Benoit Mandelbrot on Paul Lévy
We give two quotes by Benoit Mandelbrot about his teacher Paul Lévy. The first is a short extract from Mandelbrot's book The Fractalist. Memoir of a Scientific Maverick (Pantheon Books, New York, 2012), 177-178. In this Mandelbrot refers to the talk he was asked to give on 23 March 1973 in the amphitheatre Henri Poincaré of the École Polytechnique. Our second piece is an English translation of Mandelbrot's talk 'Paul Lévy, professor'.
1. Paul Lévy, by Benoit Mandelbrot.
Our pure mathematics teachers Gaston Julia and Paul Lévy differed in innumerable ways. When I was their student, the Paris mathematical world respected neither, and these two men and Szolem [Mandelbrot] had no love for one another. This did not matter to me, and they all influenced me profoundly.
Nearing sixty, Lévy was still viewed as a brilliant oddball of the first magnitude, but was "molting" into a great man in probability theory, arguably the greatest probabalist of all time. But Lévy's way of doing probability theory was too intuitive for some and too strange for others. As a result he was a loner, never to be an insider. His self-directed boldness and insight cost him much in his career and early recognition, but I found his independence admirable. I felt ready to pay the same price.
Getting to know Paul Lévy was one of my few academic accomplishments in 1954-55. He never had a formal disciple, I never had a formal teacher, and I never thought of becoming his clone or shadow. Yet much of probability theory has long consisted of filling logical gaps in his works, and in a real, though indirect, fashion, he was the teacher of several members of his family, and also mine.
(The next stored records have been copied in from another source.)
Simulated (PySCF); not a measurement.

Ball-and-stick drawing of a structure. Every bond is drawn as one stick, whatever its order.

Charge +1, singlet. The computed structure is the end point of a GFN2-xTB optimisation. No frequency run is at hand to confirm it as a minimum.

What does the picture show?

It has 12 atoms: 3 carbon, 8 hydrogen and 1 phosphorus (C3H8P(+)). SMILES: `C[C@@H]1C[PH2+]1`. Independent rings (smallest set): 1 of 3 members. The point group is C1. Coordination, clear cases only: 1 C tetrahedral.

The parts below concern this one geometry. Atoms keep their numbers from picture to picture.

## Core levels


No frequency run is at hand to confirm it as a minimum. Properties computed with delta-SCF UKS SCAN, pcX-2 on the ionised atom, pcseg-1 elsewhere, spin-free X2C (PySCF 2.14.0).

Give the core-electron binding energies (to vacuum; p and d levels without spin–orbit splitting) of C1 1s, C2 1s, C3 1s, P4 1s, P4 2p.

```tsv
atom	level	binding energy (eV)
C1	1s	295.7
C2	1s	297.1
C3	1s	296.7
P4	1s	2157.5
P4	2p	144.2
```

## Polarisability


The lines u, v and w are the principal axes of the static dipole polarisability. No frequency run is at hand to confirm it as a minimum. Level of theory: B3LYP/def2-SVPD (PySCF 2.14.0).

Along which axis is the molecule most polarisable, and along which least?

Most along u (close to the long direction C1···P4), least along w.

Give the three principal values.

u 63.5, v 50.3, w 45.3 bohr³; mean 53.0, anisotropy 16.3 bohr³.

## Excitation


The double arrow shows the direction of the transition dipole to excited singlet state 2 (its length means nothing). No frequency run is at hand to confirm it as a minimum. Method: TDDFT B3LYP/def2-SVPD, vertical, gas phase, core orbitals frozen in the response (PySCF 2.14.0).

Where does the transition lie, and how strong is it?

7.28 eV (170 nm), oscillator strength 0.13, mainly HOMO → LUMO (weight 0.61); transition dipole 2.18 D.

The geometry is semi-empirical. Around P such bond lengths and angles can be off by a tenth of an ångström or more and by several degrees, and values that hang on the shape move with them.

He documented his life, thoughts, and opinions at length in a book well worth reading because of his lack of any attempt to appear better or worse than he was. The best passages are splendid. In particular, he describes in touching terms both his fear of being a "mere survivor of the last century," and his feeling of being a mathematician "unlike all the others." This feeling was widely shared. I recall John von Neumann saying in 1954, "I think I understand how every other mathematician operates, but Lévy is like a visitor from a strange planet. His own private methods of arriving at the truth leave me ill at ease."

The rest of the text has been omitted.